The inclusion of mineral and ore imports in EU chemicals legislation REACH will raise costs for exporters and could even damage third world communities, Australia and South Africa have warned.

Under the proposed REACH legislation, importers of metals and alloys would have to know the properties of all the substances being imported, but third countries warn that it is likely to fall to the exporter to provide the necessary information and therefore incur the extra cost.

The South African ambassador to the EU, Jerry Matjila, told European Voice that many mines are part-owned by the government, which means that increased costs will see the government struggling to fund their social programmes.

He also fears that REACH could worsen unemployment figures, which in some regions of South Africa is as high as 40%. Mining exports account for more than 16% of gross domestic product (GDP) in South Africa and the industry directly employs 1.3m people.

"Many South African companies will not have the capacity to deal with REACH," he said. "We are already dealing with a lot of instability and any activity like REACH will make things worse."

Matjila argues that the Commission should carry out further impact assessments to see how the legislation would affect vulnerable areas of the world, saying that the executive needs to be aware of the "unintentional consequences" of its plans.

Mzolisi Diliza, CEO of the Chamber of Mines of South Africa, thinks that the added uncertainty of how REACH would affect the mining industry could lead to investors pulling out of the country.

"Business doesn't like uncertainty and will use other options to mitigate risk", he says.

Peter Gray, Australian ambassador to the EU, said that the Commission had "seriously underestimated" the impact of REACH on the mining industry.

According to a study released by the Australian Bureau of Agriculture and Resource Economics, Australian exports of zinc could drop by as much as 16% in the next five years and nickel and lead exports could drop by 11.8% and 6% respectively.

Australian exports of these products are worth €500 million per year and 96% of its nickel is exported to the EU (24% of its lead and 21% of zinc).

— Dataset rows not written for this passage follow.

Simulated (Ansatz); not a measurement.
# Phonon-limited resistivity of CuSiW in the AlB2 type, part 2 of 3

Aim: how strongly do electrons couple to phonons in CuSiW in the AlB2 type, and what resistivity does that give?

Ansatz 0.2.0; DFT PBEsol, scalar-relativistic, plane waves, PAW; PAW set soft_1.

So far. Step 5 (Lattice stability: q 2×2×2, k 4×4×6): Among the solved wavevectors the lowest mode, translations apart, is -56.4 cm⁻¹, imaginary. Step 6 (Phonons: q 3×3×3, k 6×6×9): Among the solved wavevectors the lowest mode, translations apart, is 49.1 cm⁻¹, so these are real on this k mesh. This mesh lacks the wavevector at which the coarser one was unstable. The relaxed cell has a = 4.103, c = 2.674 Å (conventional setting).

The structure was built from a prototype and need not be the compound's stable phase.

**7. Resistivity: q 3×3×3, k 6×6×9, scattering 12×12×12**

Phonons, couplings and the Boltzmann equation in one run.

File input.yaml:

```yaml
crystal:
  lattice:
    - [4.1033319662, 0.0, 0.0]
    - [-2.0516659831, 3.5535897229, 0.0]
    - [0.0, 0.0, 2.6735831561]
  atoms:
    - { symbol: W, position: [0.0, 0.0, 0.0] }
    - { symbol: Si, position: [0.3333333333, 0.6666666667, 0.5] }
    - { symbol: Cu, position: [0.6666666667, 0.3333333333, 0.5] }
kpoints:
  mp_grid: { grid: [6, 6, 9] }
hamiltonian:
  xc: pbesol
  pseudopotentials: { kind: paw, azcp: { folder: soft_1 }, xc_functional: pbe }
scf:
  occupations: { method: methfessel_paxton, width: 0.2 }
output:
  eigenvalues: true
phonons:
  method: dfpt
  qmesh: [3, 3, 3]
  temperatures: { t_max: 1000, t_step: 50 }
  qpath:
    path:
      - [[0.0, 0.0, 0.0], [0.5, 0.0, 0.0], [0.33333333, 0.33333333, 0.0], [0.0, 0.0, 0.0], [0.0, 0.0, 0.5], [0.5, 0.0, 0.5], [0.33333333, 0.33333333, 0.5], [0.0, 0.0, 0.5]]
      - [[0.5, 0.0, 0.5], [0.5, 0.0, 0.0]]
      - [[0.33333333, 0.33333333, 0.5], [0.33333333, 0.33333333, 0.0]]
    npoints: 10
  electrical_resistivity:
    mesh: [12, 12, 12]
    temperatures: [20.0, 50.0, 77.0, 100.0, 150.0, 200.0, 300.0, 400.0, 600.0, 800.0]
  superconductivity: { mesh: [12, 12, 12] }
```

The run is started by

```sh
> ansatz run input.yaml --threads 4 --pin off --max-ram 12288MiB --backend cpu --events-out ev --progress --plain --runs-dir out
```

"Nickel and iron ore have been around for decades and exports are already covered by health and safety policies."

A Commission official said impurities found in mined minerals and metals, such as cadmium and arsenic, mean that exports must be tested.

"The inherent properties of substances is what's important here," he said. "REACH already exempts minerals and ores if they do not meet the danger criteria."

He said that the Commission was sympathetic to the importance of mining to African countries and added that clarifications on how to apply the legislation would solve "some of the problems" such as having to examine every single shipload for different impurities.

But Australia, he said, had "exaggerated" the impact of REACH on its economy.

Australia and South Africa warned that the inclusion of mineral and ore imports in the EU chemicals legislation (REACH) would raise costs for exporters and could even damage third world communities. Under the proposed REACH legislation, importers of metals and alloys would have to know the properties of all the substances being imported, but third countries warn that it was likely to fall to the exporter to provide the necessary information and therefore incur the extra cost.